Sermons from St Faith's

Maundy Thursday Sermon 2008
Fr Mark Waters

So - we’ve come down into Jerusalem again this week.
Our annual trip to the festival. Why have we come? Well it might sound a bit strange for a nice respectable group of people like us, but we’ve come here this week to take part in a public lynching.

The dictionary says that a lynching is "Any act of violence inflicted by a mob upon the body of another person which results in the death of the person," And during Holy Week we recreate in our liturgy the remembrance of a public lynching.
The word ‘remembrance’ in the bible is ‘anamnesis’ – which means putting back together again – we’re putting back together again all the aspects of a public lynching. We do it in every mass or eucharist. But in Holy Week we do it in detail.

Why should we want to do that? For one reason only. Because it’s the only way to make sure that we do not ourselves get involved in lynching behaviour.

Some years ago there was a famous experiment conducted by social scientists. They put some volunteers in charge of the controls of equipment which they were told gave electric shocks to some other people they could see through a glass screen sitting in electric chairs.

The volunteers were told that they were to give electric shocks to the people in the electric chairs when the leaders of the experiment told them that those people weren’t being cooperative in giving the correct answers to some questions.

What the volunteers did not know was that the people in the electric chairs were actors, and that when the volunteers worked the controls the actors would pretend to be suffering pain.

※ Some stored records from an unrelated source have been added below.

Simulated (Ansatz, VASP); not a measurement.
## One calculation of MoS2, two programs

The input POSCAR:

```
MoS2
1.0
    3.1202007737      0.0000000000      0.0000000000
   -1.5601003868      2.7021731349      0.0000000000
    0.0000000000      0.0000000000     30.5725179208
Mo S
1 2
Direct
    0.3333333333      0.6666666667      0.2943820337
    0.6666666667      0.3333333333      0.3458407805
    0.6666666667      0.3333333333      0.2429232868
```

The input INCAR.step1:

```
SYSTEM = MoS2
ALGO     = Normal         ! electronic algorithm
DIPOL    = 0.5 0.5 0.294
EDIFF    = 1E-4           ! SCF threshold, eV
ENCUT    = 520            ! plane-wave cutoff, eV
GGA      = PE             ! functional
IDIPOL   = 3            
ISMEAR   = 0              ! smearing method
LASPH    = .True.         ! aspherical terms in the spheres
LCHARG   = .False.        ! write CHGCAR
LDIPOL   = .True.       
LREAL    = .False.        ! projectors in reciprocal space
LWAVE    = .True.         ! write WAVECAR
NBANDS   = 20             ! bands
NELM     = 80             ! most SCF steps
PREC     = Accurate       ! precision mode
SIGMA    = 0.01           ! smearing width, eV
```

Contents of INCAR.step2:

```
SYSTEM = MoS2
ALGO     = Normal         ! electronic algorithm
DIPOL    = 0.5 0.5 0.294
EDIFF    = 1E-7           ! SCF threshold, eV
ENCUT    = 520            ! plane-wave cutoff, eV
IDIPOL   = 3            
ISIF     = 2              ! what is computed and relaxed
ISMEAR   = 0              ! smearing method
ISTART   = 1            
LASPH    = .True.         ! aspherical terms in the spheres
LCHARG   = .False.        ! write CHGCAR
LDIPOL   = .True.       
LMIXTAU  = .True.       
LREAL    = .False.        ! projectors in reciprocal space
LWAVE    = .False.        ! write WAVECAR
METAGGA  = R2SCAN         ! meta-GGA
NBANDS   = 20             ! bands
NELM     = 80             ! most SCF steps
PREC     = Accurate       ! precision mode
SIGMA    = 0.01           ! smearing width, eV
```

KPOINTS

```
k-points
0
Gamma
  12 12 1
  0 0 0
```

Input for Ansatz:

The scientists were not prepared for the results of their experiment which was that almost all of the volunteers were ready to turn up those controls until the people in the electric chairs were (apparently) screaming with pain. As long as the experiment leaders told them to turn up the controls, the volunteers kept turning up the controls – even though they thought they were giving electric shocks to real human beings and causing great suffering.

We human beings have a frightening tendency to objectify people. If they are not one of us, if they are anonymous, if we think they deserve it, there is little that we would not do to them in certain conditions. Left to ourselves, we human beings get involved in lynchings.

Right from the beginning of our biblical tradition
- Cain killing his brother for the sake of a meal.
- Joseph’s brothers in a jealous rage throwing him in a pit and leaving him for dead
- The killing of all the Old Testament prophets who had an uncomfortable message
- Herod beheading the troublesome Jn the Baptist
- The scribes and Pharisees preparing to stone the woman caught in the act of adultery
And countless examples in between. If you want other examples, just open a newspaper. It’s as if we can’t help ourselves.

A lynching is the most extreme form of excluding behaviour. The permanent form. It’s about permanently getting rid of someone from among us – someone who we feel perhaps dangerously different to us, or eccentric, or who makes us feel uncomfortable, or who challenges us.

You can see the same dynamic working itself out amongst prisoners in our jails.  They’ve clearly done wrong or they wouldn’t be there. They have offended against society’s laws, and there is no way they can deny it. But the murderers, the rapists, the child abusers – well they are something else aren’t they – we ordinary prisoners are not like them. They need some real punishment. They’re going to deserve all that they’re going to get. We have no compunction at all about injuring or killing them. In fact we’ll be doing the world a favour. It will also make us feel better about ourselves – even if we are prisoners – at least for a short time.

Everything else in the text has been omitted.